But Jacobs would immediately ask her characteristic question: who owns the buildings? The AI tools that enable this building boom are currently priced like old buildings—accessible enough for experimentation, cheap enough to fail in. That pricing reflects a business decision made by companies that are currently investing far more in capability than they are recovering in subscription revenue. When the investment phase ends and the monetization phase begins, the cheap space may cease to be cheap. The artists' lofts in SoHo were cheap until the art made them desirable. The early blogging platforms were cheap until the venture capital ran out. Old buildings, new ideas—but who has the right to raise the rents?
The task seepage documented by the Berkeley researchers—the colonization of professional pauses by AI-accelerated work—maps precisely onto Jacobs's warning about the automobile. Cars moved people faster through neighborhoods rather than in them, and the neighborhoods that lost their pedestrians lost their sidewalk ballet, and the neighborhoods that lost their ballet lost their vitality. AI is doing to professional communities what the automobile did to urban neighborhoods: enabling faster, more individual movement at the cost of the casual, slow, inefficient encounters through which collective knowledge circulates, standards are maintained, and innovation compounds.
Jane Jacobs was born Jane Butzner in 1916 in Scranton, Pennsylvania, and moved to New York City in 1934 with thirty dollars in her pocket and a belief that cities were more interesting than her hometown. She worked as a journalist, settled in Greenwich Village, and began watching her street with the systematic attentiveness of a field researcher who had never been told which details were important. Her observations—of the choreography of the sidewalk, the ecology of the mixed-use block, the social functions performed by the most apparently trivial commercial establishments—accumulated for years before they found their theoretical framework.

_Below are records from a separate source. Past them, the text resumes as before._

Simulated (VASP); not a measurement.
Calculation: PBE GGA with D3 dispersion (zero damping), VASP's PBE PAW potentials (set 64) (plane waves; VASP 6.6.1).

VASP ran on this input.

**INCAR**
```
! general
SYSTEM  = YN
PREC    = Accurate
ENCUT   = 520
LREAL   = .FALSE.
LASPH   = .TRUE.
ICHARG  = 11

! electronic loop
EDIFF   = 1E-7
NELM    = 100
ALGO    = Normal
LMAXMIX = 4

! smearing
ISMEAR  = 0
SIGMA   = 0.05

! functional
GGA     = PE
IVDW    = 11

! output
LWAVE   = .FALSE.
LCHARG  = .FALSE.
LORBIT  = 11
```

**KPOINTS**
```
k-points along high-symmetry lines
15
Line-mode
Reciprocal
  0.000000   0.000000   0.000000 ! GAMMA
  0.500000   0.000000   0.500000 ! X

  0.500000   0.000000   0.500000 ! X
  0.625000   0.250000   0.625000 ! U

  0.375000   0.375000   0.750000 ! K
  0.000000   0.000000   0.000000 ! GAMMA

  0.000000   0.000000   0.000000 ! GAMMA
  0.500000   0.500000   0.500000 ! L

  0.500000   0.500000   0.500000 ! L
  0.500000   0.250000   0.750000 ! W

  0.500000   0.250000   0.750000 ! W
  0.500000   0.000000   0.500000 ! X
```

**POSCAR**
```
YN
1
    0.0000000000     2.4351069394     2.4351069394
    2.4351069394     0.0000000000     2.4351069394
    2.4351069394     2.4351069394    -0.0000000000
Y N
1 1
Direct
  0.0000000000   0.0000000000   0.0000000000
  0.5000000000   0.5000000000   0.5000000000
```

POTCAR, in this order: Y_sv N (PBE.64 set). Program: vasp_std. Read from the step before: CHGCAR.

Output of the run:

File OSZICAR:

The trigger was Robert Moses. In the late 1950s, Moses proposed a highway through the heart of lower Manhattan that would have demolished SoHo, Little Italy, and parts of Greenwich Village—the neighborhoods that Jacobs had spent years watching and documenting. The fight against the Lower Manhattan Expressway galvanized Jacobs's analytical work into political action: she organized the opposition, testified before city councils, and won. The highway was never built. The neighborhoods survived. And the book she published in 1961, The Death and Life of Great American Cities, enshrined the framework she had developed in the course of watching, thinking, and fighting.
Her later work extended the urban framework into economic theory. The Economy of Cities (1969) introduced import replacement as the engine of economic growth and demolished the comparative-advantage orthodoxy that had dominated development economics since Ricardo. Cities and the Wealth of Nations (1984) extended that argument into a critique of national economic policy. She died in 2006, having spent fifty years demonstrating that the unit of economic analysis is the city, not the nation-state, and that the source of economic vitality is diversity, not efficiency.
The Sidewalk Ballet. Jacobs's term for the intricate, unchoreographed order of a functioning street—the specific combination of diverse uses, varied schedules, and density of pedestrian traffic that keeps the street populated, safe, and alive without police, planners, or organizers. The sidewalk ballet is the mechanism through which the neighborhood sustains itself, circulating local knowledge through casual exchanges that no formal institution can replicate and no algorithm can schedule.
The Four Conditions of Vitality. Jacobs's four conditions for urban diversity—mixed primary uses, short blocks, buildings of varying age, and sufficient density—are the structural prerequisites for the sidewalk ballet. Each has a precise digital equivalent in the AI economy: mixed uses map to the collapse of professional function boundaries that AI enables; short blocks map to rapid feedback loops between builder and user; old buildings map to accessible pricing that enables low-cost experimentation; density maps to professional community density that sustains shared knowledge.
Import Replacement. Import replacement—the process by which local practitioners replace externally supplied products with locally created substitutes—is, in Jacobs's account, the single most important mechanism of economic development. Each replacement adds a new capability to the local ecosystem, generates knowledge, and makes the next replacement possible. AI tools have made import replacement available at a scale and speed Jacobs could not have imagined, by collapsing the cost of building from months and teams to days and individuals.
Catastrophic Money. Catastrophic money—Jacobs's term for capital that arrives too fast, in quantities too large, directed by interests too remote from local conditions, to support organic development—is the primary threat to the diversity that import replacement produces. The hundreds of billions of dollars flowing into AI development from a handful of providers is the most consequential catastrophic money in the history of technology, capable of either sustaining or absorbing the diverse building ecosystem it currently enables.
The Monoculture Risk. A monoculture—an economy dominated by a single approach, tool, or aesthetic—is not merely ugly but structurally fragile. An economy in which all builders use the same AI system, trained on the same data, producing outputs that converge on the same statistical norms, is an economy that shares the same blind spots and the same failure modes. Detroit was the richest city in America until the automobile industry contracted, and then it had nothing. The digital economy that converges on a handful of AI providers may face the same structural fragility.